The Raptors would surely love it if Shead would lean into any and all advice VanVleet might have for the young point guard.

And doubtless, too, the Raptors would love it if Shead and the young core of players who will likely fill out the bottom end of head coach Darko Rajakovic’s roster and rotation will one day emulate the path taken by VanVleet and his peers early in their careers in Toronto, which represent the highwater mark for the franchise and its player development program.

Granted, it’s unlikely.

No one could have reasonably expected that VanVleet, Norman Powell, Pascal Siakam, and Delon Wright—four players who were either undrafted (VanVleet), taken in the second round (Powell), or taken late in the first round (Siakam and Wright, chosen 27th and 20th, respectively) in 2015 and 2016—would all turn into fantastic NBA players. The Raptors hit the jackpot again when they selected OG Anunoby 24th overall in 2017.
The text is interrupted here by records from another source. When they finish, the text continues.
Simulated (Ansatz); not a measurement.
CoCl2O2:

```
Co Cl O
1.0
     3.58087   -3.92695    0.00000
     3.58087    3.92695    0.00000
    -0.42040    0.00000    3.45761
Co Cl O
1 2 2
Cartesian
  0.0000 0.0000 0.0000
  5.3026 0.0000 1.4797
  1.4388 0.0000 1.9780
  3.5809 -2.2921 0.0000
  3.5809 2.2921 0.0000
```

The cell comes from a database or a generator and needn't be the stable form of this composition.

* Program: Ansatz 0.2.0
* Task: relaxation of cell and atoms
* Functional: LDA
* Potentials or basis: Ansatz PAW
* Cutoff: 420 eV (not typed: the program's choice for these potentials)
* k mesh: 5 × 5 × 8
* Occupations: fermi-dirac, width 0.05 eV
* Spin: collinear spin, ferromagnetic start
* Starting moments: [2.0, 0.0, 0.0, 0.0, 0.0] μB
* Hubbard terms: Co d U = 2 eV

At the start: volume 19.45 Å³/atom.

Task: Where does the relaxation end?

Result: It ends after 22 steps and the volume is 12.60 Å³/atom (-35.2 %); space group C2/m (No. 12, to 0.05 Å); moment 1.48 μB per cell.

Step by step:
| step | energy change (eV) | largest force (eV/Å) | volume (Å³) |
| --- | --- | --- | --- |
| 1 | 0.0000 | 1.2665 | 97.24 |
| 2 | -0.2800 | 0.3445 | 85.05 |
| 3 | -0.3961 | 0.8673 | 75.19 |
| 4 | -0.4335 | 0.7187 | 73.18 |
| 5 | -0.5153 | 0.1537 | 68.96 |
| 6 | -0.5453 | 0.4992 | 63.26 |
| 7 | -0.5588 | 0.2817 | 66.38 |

Collectively, that quintet now has 41 years of combined NBA experience (and counting) and is guaranteed $854 million through the end of their current contracts.

Siakam, VanVleet and Anunoby share all-NBA and All-Star designations, Powell remains one of the most valuable reserve players in the league, and Wright remains a sought-after veteran rotation player.

How unlikely it is that any of the youngsters vying for minutes in the rotation this season have even a fraction of that impact is underlined by the reality that for all the success the Raptors had finding and developing young players taken outside the draft lottery, they haven’t been able to emulate it since.

The only undrafted player they’ve hit on after VanVleet is Chris Boucher, and they haven’t had a second-rounder turn into a rotation player since Powell. Malachi Flynn, taken 29th overall in 2020, never panned out.

This time around, the team is taking a strength-in-numbers approach.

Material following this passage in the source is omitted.